But if we are talking about the cost of abstractions, the biggest elephant in the room is that Go's GC is NOT optional, which makes it unsuitable for ... (1) systems programming and (2) real-time systems.

C++ and Rust do not suffer from this. And Go is not even suitable for soft real-time systems, because for that you need a GC that never stops the world - right now Go is even less suitable than Java in this regard, because at least for Java you've got the pauseless GC from Azul Systems.

> "But, for systems programming, abstractions suck. They always, always have a cost."

That's a logical fallacy, because if all abstractions suck, then why aren't we doing "systems programming" in assembly (were systems programming is whatever the definition du-jour you prefer to fit Go in)? Clearly, it depends on the project on where it can draw the line, since we are always doing compromises for gained productivity, no? And going back to the non-optional garbage collection that's not even suitable for soft real-time systems, it kind of makes the point on Go avoiding higher-level abstractions on purpose kind of bullshit.
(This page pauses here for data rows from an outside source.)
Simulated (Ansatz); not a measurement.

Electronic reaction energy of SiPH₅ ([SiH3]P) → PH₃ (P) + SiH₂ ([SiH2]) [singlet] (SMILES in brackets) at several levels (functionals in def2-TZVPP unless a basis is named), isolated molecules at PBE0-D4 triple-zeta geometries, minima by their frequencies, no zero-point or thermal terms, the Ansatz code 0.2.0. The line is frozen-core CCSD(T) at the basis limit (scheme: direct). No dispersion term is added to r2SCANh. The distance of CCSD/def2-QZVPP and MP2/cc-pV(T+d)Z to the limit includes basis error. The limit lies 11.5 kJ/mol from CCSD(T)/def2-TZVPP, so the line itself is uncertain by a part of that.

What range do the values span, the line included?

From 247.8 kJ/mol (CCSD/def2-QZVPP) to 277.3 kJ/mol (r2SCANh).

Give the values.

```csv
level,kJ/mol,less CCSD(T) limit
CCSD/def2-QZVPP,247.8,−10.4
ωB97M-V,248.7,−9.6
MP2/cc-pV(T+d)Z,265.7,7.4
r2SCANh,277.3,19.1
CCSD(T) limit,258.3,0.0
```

> "It does not make it possible to make things pretty (ugh, nil)."

It's not about pretty-ness, it's about correctness - which in a language containing memory unsafe constructs that can lead to billion dollar bugs (i.e. Heartbleed), is a freaking huge deal. Rust is very innovative in this regard, because it's a systems programming language that solves many issues by means of its more advanced type system - and surely no type system is perfect, but even a single bug that's caught by the compiler, that's a bug that won't reach production.

> "It just makes it impossible (ok, really hard) to overcomplicate things."

I wish developers would stop equating "complicated" to things "I don't understand". That's not what complicated means. Here's the definition: "consisting of many interconnecting parts or elements". That Go doesn't allow certain higher-level abstractions, that's in itself a recipe for complications.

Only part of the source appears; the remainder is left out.